Chilean cement company, Cementos Bio Bio SA, said Wednesday that based on its preliminary findings it doesn’t expect Saturday’s deadly earthquake to affect its financial situation.
"All of the companies in the group have insurance that covers damage to their installations and business interruptions," the company said in a filing with the Santiago Stock Exchange.
Cementos Bio Bio said it is working to bring its largest cement factory in Curico online after it suffered minor damage, while it’s still trying to quantify possible damages to its No. 2 cement factory in the port city of Talcahuano.
Curico and Talcahuano accounted for 52 per cent and 23 per cent, respectively, of the company’s installed capacity of 3.25Mt of cement in 2008.
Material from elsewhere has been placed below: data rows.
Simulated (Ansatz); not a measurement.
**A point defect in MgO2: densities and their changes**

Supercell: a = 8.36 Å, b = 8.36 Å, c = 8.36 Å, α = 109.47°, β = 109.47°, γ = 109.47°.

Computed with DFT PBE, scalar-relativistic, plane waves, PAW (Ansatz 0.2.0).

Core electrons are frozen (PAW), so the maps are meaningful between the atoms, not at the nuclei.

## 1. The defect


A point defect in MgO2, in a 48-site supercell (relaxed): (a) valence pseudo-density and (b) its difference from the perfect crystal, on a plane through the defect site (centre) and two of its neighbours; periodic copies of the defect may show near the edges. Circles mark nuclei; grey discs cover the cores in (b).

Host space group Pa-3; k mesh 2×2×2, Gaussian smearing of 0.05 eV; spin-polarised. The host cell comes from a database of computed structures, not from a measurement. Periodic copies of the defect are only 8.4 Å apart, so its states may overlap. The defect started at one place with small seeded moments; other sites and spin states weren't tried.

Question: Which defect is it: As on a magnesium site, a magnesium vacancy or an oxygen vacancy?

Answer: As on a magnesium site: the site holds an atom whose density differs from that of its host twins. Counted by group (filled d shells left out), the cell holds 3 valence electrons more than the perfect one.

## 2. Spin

The company said that only two of its more than 45 concrete plants in Chile have been temporarily closed.
"In any case, the situations described don’t impede us from meeting the needs of our clients throughout the country," Cementos Bio Bio said.
Talcahuano, the country’s second-largest city Concepcion, as well as smaller cities throughout south-central Chile were heavily damaged by the 8.8 magnitude earthquake.
Chile’s cement industry is dominated by Grupo Polpaico SA, locally-owned Cementos Bio Bio SA, and Melon SA, which is controlled by Peru’s Brescia Group.
Cementos Bio Bio said its ceramics factory in Santiago was badly damaged, and that its still doesn’t have any information about a ceramics factory near Concepcion.
Shares of Cementos Bio Bio fell 15.5 per cent to close at CLP1511.30 on Wednesday, after rallying 33 per cent the previous session as investors bet the company stands to benefit from reconstruction work.